Author Peter C. Newman will join me on my show on Sunday, November 27th!!

CBC-TV documentary lets viewers listen to Mulroney audio tapes
TORONTO (CP) – It’s one thing to read them.
But it’s quite another to actually hear the words of Brian Mulroney in those audio tapes compiled by author Peter C. Newman and which formed the basis of Newman’s provocative summertime book The Secret Mulroney Tapes: Unguarded Confessions of a Prime Minister.
On Monday night, CBC-TV airs a feature-length documentary version, and for the first time Canadians will actually hear the former PM in all his profanity-laced glory, usually in phone calls to Newman in which he appears to be trying to dictate his own place in history while summarily denouncing his political rivals.
“I was a fly on the wall for the conversations,” says producer-director Mike Sheerin about listening to the tapes early this past summer. “It creates a mood. It’s theatre of the mind, even though it’s television.”
The listener is struck first by the breadth of the obscenities, not always provoked by passion but clearly a staple of the rhetoric of a private personality far different from the public one.
But Sheerin doesn’t think Mulroney swears all that much, or that it’s a big deal.
“He uses it to punctuate certain sentences here and there. I do that. … It’s just sort of normal talk.”
The former prime minister displays a loathing for members of the parliamentary press gallery, who trigger the strongest obscenities during the 90-minute film.
Beyond that, the tapes prove equally remarkable for revealing Mulroney’s apparent disdain for his opponents, from Pierre Trudeau to Jean Chretien, and even for his own party colleagues, from Joe Clark to Lucien Bouchard, who he insists did not quit the Tory cabinet in 1990 as history has recorded.
“I fired him,” Mulroney says bluntly, although the revelation was not included in Newman’s book. Sheerin doesn’t know why except that Newman may simply have forgotten with the mountain of material he had to work with.
The sound clips, chosen from hundreds of hours of phone calls and in-person interviews taped over two decades, are married to relevant newsreel clips of the day, interspersed with on-camera comments by Newman himself. There is no narration.

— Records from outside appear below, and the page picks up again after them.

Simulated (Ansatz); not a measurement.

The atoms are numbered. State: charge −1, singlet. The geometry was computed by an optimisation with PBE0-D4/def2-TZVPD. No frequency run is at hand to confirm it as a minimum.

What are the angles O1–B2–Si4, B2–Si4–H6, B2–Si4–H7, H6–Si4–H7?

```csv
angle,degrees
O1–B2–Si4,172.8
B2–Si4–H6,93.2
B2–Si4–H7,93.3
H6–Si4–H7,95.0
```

Sheerin says he befriended Newman two years ago when he was producing a CBC Life & Times biography on him. He was one of only a handful of people who were aware at the time that Newman was working on his book, and that led to Sheerin assembling this companion documentary in secrecy under the rather melodramatic code name Project X.
“I don’t feel I betrayed Brian Mulroney,” Newman declares in the film, conceding, however, that he was seen as the prime minister’s “pet journalist.”
But when the book was published in September, news reports said Mulroney felt devastated and betrayed, and that he had been unaware he was being taped in most of his conversations with Newman. The phone calls were supposed to be off the record, said Mulroney’s spokesman Luc Lavoie.
Mulroney was not planning any legal action over the book, Lavoie said at the time. And last weekend he said Mulroney would be unlikely to comment on the tapes.
Sheerin says the friendship between the two men soured in 1995 when Newman wrote a book that was harsh on Mulroney’s legacy.
At 76 and his reputation established, Newman himself may not care that he comes across in the documentary as a fawning yes man to the leader of the country, there to apply salve to his political wounds during late-night phone calls that Newman insists were not off the record.
Still, in terms of the traditional media-politician arm’s-length relationship, there’s something unseemly about the Newman-Mulroney relationship as it evolves on tape.
“Mr. Newman? The prime minister is on the line …” the voice of the PMO operator says, and from there it’s Brian and Peter and evidence of an intellectual cosiness that went back for decades.
Sheerin says it’s an oral history as told by Mulroney and there’s no attempt to portray a black hat or a white hat.
“This isn’t a political film. This is a character film. We don’t judge at the end of the day. The viewer will have those biases and judgments already.
“I don’t think it’s going to change your opinion, at least it’s not designed to change your opinion of Brian but just to get a better sense of who he was as a character, as a human being.”
On Tuesday Newman was served with a statement of claim from Conrad Black alleging that the writer libelled him in his 2004 book Here Be Dragons.
Sheerin says no attempt was made to contact Mulroney for the documentary due to the secret nature of the project, but he does not expect any legal challenges against himself or Newman for broadcasting the tapes.